Principal Risks and Uncertainties
The Board regularly reviews the principal risks and
uncertainties which it has identified, together with the mitigation
actions it has established to manage the risks. These are set out
within the Strategic Report contained within the Annual Report for
the year ended 31 October 2017. The Board has identified the
principal risks and uncertainties facing that Company which can be
summarised under the following headings:
-- Investment strategy and objectives
-- Investment management
-- Income/dividends
-- Financial obligations
-- Gearing
-- Regulatory
-- Operational
The Company's principal risks and uncertainties have not changed
materially since the date of the Annual Report and are not expected
to change materially for the remaining six months of the Company's
financial year.
Going Concern
The Company's assets consist substantially of equity shares in
companies traded on the London Stock Exchange which are, in most
circumstances, realisable within a short timescale. The Board has
set limits for borrowing and regularly reviews actual exposures,
cash flow projections and compliance with banking covenants. As
such, the Directors believe that the Company has adequate financial
resources to continue in operational existence for the foreseeable
future and at least 12 months from the date of this Report.

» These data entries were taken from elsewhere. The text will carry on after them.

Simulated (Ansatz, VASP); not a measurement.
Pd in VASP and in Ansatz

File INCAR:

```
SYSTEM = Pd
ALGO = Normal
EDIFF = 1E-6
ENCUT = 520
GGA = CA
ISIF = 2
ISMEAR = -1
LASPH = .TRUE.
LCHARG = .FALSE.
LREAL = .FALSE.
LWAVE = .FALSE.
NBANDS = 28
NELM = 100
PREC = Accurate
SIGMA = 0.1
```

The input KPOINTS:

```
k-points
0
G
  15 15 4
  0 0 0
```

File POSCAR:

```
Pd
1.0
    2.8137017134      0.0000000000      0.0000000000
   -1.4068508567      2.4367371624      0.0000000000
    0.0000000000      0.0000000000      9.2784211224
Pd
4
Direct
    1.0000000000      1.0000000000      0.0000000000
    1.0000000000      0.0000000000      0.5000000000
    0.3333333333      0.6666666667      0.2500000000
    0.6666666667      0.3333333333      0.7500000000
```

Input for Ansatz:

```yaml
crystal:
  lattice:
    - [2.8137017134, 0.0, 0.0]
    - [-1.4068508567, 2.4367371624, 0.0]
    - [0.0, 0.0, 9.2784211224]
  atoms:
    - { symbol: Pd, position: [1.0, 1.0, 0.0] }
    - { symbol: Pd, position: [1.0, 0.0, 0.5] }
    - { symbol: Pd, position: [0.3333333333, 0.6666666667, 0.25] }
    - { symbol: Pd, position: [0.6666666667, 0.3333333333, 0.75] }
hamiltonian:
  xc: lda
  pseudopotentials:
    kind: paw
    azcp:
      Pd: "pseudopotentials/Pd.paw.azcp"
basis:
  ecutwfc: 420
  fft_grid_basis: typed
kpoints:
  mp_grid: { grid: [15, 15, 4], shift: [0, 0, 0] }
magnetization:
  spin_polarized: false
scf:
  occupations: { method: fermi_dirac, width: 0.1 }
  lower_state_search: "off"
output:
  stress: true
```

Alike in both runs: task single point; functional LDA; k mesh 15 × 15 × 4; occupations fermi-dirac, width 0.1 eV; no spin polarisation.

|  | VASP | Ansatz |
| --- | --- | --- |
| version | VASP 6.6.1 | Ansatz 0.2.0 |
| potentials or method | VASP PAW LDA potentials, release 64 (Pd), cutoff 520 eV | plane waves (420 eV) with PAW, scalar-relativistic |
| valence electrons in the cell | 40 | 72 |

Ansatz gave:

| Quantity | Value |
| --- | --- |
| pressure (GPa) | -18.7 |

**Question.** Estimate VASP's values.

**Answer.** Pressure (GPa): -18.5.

As explained in the Chairman's Statement, the Board has
announced proposals for the merger of the Company with Standard
Life UK Smaller Companies Trust plc ("SLS"), an investment trust
with a similar mandate managed by the Company's Manager. As stated
in the Chairman's Statement, the Board believes there are a number
of benefits of the merger. The merger would be effected by way of a
scheme of reconstruction of the Company under section 110 of the
Insolvency Act 1986 resulting in the voluntary liquidation of the
Company and a roll-over of shares in the Company into SLS.
The Directors are aware that should this transaction proceed to
completion, the Company will no longer exist as a corporate entity.
In accordance with accounting standards, this obviously constitutes
a material uncertainty that may cast significant doubt upon the
Company's ability to continue as a going concern. The Directors
clearly still consider that in the event that the merger doesn't
proceed, the Company would continue as a going concern.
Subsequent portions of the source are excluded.